A new rule from the Federal Aviation Administration will make it easy for airlines to share information regarding their pilots with each other.
It's the latest step to improve air safety as a result of the crash of Colgan Air Flight 3407 in Clarence Center 12 years ago.
The Pilot Records Database will be maintained by the F.A.A., and will require the airlines to report their pilots' employment history, training and qualifications.
The information can now be shared between air carriers, which will also be required to review records in the database before hiring pilots.
The database will include the following information:
- FAA pilot certificate information, such as certificates and ratings
- FAA summaries of unsatisfactory pilot applications for new certificates or ratings
- FAA records of accidents, incidents, and enforcement actions
- Records from employers on pilot training, qualification, and proficiency
- Pilot drug and alcohol records
- Employers’ final disciplinary action records
- Pilot records concerning separation of employment
- Verification of pilot motor vehicle driving record.
This measure was part of the push made by the families of the 49 passengers and crew who died, along with another person on the ground, when the crash occurred in February of 2009.
"I've said this before that in New York State, if you want to drive a school bus, they check their records all the way to when you got your driver's license," said John Kausner, who along with his wife Marilyn, lost their 24 year old daughter in the crash later blamed on pilot error.
"He was not qualified to fly that plane... he had failed five check rides prior to that and the airline didn't know it," John Kausner said. "And they testified at the NTSB hearing that had they known it, they wouldn't have hired him."
But while it's taken 12 years to get to this point airlines will have more than three years more to fully comply with the new rules.
"Welcome to the federal government," John Kausner said. "Yes, they have to come into compliance in 36 months. I think they have all the data collected, so why it can't be next month is beyond me but that's where we're at."
Flight 3407 families are heralding the news, however, as an important and final piece of a puzzle toward safer skies, which follows their previously successful efforts to lobby for increased and more rigorous pilot training and for mandatory rest periods between flights for air crews.
"It's a proud moment for us and we believe that the greatest legacy to our loved ones are all the lives that have been saved because they inspired us and we feel like we finished the race," Marilyn Kausner said.

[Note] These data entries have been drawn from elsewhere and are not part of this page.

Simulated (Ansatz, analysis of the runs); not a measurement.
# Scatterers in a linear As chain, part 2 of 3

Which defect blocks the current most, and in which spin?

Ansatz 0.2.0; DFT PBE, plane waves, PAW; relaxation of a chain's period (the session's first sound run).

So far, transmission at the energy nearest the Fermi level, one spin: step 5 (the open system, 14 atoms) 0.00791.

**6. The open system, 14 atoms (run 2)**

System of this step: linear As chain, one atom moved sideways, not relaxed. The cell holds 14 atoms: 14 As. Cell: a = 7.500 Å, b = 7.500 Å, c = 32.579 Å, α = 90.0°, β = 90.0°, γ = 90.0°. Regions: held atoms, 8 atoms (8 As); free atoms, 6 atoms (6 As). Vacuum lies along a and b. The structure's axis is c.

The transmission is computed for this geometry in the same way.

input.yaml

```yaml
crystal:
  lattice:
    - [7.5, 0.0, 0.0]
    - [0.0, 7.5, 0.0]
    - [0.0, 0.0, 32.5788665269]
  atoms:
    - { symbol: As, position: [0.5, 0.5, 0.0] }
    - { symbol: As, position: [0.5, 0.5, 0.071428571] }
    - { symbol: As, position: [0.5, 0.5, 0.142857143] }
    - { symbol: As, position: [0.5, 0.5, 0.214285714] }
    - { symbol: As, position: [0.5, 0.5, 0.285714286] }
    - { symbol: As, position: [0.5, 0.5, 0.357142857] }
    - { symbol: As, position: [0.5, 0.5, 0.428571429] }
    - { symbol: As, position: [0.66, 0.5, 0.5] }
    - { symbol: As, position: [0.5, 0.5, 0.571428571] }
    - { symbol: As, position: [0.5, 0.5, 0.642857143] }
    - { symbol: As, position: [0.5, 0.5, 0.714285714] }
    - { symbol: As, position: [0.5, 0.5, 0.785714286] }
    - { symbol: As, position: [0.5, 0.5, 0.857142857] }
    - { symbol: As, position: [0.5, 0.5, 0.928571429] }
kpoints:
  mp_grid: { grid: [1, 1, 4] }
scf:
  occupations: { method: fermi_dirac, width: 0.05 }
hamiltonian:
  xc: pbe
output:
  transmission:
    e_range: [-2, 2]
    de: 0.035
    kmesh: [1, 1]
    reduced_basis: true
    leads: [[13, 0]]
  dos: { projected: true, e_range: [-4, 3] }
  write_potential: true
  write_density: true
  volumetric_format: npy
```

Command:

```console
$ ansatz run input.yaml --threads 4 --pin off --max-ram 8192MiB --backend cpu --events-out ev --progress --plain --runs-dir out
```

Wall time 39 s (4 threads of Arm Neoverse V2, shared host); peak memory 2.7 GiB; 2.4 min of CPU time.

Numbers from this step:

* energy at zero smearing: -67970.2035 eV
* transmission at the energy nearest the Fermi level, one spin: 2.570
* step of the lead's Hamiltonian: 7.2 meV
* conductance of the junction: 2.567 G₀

Added her husband, "A lot of people don't realize that we haven't had an airline crash in the United States in 12 years. In the 20 years preceding that there was more than one crash per year on average in the United States. That was the record before the 3407 crash, and in the 12 years since there have been zero. And that's not just due to our efforts, but also due to the efforts of our congressional delegation and media which has kept these issues in the public eye."